Parks and Recreation is over, and while that network’s sitcom slate is in shambles (Undateable? Really, NBC?), and while CBS’s sitcom slate is laugh-track central, and nobody watches Fox’s solid live-action sitcoms, ABC is quietly ruling the quality sitcom roost. They have corned the market on family sitcoms, led by Modern Family; the blue-collar family joint, The Middle; the excellent African-American sitcom, Black-ish; and the good-and-getting-better Asian-American sitcom, Fresh Off the Boat.

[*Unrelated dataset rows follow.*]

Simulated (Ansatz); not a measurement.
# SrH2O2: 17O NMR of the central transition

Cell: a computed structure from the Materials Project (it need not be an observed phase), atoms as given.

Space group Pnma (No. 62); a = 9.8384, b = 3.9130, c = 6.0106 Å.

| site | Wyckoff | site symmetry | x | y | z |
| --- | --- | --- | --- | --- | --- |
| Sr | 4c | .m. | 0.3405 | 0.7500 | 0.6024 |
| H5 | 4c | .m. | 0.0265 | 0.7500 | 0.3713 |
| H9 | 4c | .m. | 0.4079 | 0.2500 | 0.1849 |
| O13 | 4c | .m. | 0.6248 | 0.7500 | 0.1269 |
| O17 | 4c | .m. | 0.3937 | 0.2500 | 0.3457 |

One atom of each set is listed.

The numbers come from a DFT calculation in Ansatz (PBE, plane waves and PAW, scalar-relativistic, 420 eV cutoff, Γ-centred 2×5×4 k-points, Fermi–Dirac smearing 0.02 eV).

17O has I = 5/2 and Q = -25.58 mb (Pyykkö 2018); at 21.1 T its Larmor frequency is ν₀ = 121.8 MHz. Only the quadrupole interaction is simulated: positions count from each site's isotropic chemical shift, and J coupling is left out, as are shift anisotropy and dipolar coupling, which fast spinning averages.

The Goldbergs, however, may be my favorite of the bunch. It’s not only this decade’s Wonder Years, but it’s an incredibly fun homage to the ’80s. While working ’80s touchstones into almost every episode could come off as gimmicky, The Goldbergs does a solid job of making the pop culture references work for the story without becoming the story (it also gets bonus points for successfully mixing pathos with humor; as with with Wonder Years, every episode will leave you feeling misty).
The most recent episode of The Goldbergs took up Ferris Bueller’s Day Off and saw the older brother, Barry Goldberg, attempting to replicate the events of the movie, only to find out that he’s not nearly cool enough to pull it off. It ended with a rousing, off-key version of “Twist and Shout” during the homecoming dance that was nothing short of crowd-pleasing.
There were obviously a lot of allusions to Ferris Bueller, but what I really appreciate about The Goldbergs is that creator Adam Goldberg really, really was an ’80s geek. When he pays homage to Ferris Bueler, he goes all in, which means replicating even one of the film’s famous continuity errors.
Some of you may recall this continuity error from the movie (via Reddit user Doctorjames25):
Notice when Cameron (Alan Ruck) falls into the pool, the chair stays on the diving board. However, as you can see from the shot of Cameron in the pool, the chair is clearly in there with him. Yet, there it is again on the diving board as Cameron comes back to the surface.